Dragsmark Abbey was a Premonstratensian canonry in Båhuslen, formerly Norway, now Bohuslän, Sweden.

Contents

History

The monastery at Dragsmark, also known as "Marieskog" in Norwegian[1], was founded some time before 1260[2], with the support of King Håkon Håkonsson, and was dedicated to the Blessed Virgin Mary.

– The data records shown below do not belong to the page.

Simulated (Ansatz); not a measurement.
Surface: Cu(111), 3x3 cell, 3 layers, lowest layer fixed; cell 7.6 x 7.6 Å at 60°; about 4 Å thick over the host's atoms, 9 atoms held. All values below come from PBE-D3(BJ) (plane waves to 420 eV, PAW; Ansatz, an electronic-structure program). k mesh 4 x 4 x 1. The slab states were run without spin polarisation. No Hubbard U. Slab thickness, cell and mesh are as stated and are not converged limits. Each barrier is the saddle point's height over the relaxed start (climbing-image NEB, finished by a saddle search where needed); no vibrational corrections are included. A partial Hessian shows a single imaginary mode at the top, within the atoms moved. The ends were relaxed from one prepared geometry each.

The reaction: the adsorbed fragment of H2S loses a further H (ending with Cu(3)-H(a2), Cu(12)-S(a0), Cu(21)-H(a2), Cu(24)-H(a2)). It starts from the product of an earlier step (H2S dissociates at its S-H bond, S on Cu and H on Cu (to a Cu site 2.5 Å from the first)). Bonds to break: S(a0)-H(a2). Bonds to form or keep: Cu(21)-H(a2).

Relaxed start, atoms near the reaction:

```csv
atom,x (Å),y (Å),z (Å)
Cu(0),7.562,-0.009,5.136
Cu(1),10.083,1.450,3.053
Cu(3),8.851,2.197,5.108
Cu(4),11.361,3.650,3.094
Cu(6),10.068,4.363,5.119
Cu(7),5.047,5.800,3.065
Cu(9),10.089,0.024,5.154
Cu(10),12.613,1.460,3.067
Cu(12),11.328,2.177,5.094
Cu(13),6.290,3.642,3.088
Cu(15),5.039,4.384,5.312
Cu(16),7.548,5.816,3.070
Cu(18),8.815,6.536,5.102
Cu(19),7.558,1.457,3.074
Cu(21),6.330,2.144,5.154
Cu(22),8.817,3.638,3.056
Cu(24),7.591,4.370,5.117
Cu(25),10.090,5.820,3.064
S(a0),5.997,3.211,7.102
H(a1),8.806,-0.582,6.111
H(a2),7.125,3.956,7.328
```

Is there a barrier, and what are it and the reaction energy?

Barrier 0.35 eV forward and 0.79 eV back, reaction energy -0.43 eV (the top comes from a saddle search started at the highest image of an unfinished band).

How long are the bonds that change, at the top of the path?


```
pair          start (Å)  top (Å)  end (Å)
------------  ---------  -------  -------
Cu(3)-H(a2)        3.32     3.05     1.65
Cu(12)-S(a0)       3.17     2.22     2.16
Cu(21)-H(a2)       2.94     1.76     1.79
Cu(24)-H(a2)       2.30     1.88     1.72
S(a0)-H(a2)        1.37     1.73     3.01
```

The abbey was very wealthy in its heyday and ran a prestigious school, but declined during the 15th century, and as early as 1519 was in the control of a lay administrator, the first monastery in Norway to be secularised. With the Reformation the Crown granted it to a tenant in 1532, with a condition that the remaining canons had to be maintained. The buildings fell into disrepair, and in 1610 were used as a quarry for stone for the construction of Båhus Fortress.

Site

Dragsmark Abbey ruins: chapter house

The monastery ruins are on the west of Borkeneset on the fjord between Uddevalla and the sea, north of the island of Orust.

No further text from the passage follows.